Rocket Lab Will Try To Catch Another Reusable Rocket Using A Helicopter

In May 2022, California-based space upstart Rocket Lab wowed the world by catching a rocket's first stage booster mid-air using a helicopter. It was a huge step toward achieving the holy grail of reusable rockets, an accomplishment only the likes of Musk-led SpaceX and Jeff Bezos-backed Blue Origin can brag about. Rocket Lab will attempt a second launch-and-recovery mission involving its in-house Electron rocket and a helicopter on November 4, 2022 (via Business Wire).

"We're eager to get the helicopter back out there and advance our rocket reusability even further by bringing back a dry stage for the first time," notes Rocket Lab founder and CEO Peter Beck. Once recovered, the Electron stage will be transferred to Rocket Lab's Auckland facility where it will be checked for reusability. The mission, dubbed Catch Me If You Can, will deliver the Mesospheric Airglow/Aerosol Tomography and Spectroscopy (MATS) satellite on behalf of the Swedish National Space Agency (SNSA).

The MATS science research satellite will help the experts over at SNSA study the wind and weather dynamics in the upper layer of the atmosphere. During the first helicopter-assisted rocket recovery mission back in May, Rocket Lab's Electron launch vehicle injected 34 satellites into orbit. Notably, Rocket Lab has also been selected by NASA for delivering the CAPSTONE mission to the moon and it is also working with Japan's JAXA space agency to handle the space debris problem.
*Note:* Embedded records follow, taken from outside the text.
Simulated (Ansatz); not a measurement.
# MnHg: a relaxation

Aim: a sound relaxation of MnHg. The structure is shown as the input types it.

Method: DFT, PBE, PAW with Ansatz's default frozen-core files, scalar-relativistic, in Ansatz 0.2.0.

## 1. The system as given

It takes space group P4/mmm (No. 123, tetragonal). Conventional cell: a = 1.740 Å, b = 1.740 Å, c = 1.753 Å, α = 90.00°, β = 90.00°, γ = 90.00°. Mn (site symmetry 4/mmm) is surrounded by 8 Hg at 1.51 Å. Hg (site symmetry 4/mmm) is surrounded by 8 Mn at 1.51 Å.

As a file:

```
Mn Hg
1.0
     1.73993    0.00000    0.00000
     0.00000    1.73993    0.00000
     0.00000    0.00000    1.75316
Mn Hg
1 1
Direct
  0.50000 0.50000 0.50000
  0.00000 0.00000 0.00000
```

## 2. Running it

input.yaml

How do you catch a rocket mid-air?

The Electron rocket launch system is capable of delivering payloads weighing up to 330 pounds at a peak altitude of around 310 miles. The second stage, which pushes the payload, relies on a Rutherford Vacuum Engine for propulsion, while the reusable first stage packs nine Rutherford Sea Level Engines, with each unit generating 5,600 LBF pound-force.

Just over two minutes after the launch, the Electron rocket's second stage will separate and continue its ascent to the orbit with the payload inside. The first stage, which is going to withstand a temperature of up to 4,352 degrees Fahrenheit as it falls down with a speed of over 5,150 miles per hour, will deploy its parachute system five minutes after separation. The parachute will slow down the fall speed to a much more manageable 22 miles per hour, at which point a helicopter will swoop in at the same speed to catch it mid-air. The catching part is handled by a customized capture hook attached to a Sikorsky S-92, which is a twin-engine helicopter that is capable of flying at a speed of 190 miles per hour and carrying huge payloads.

The company says its first "There And Back Again" mission was successful, as the recovered and refurbished Rutherford engine passed all the pre-launch quality tests. The ultimate goal is to capture the engine assembly in such a shape that it can be used for repeat missions without requiring much work.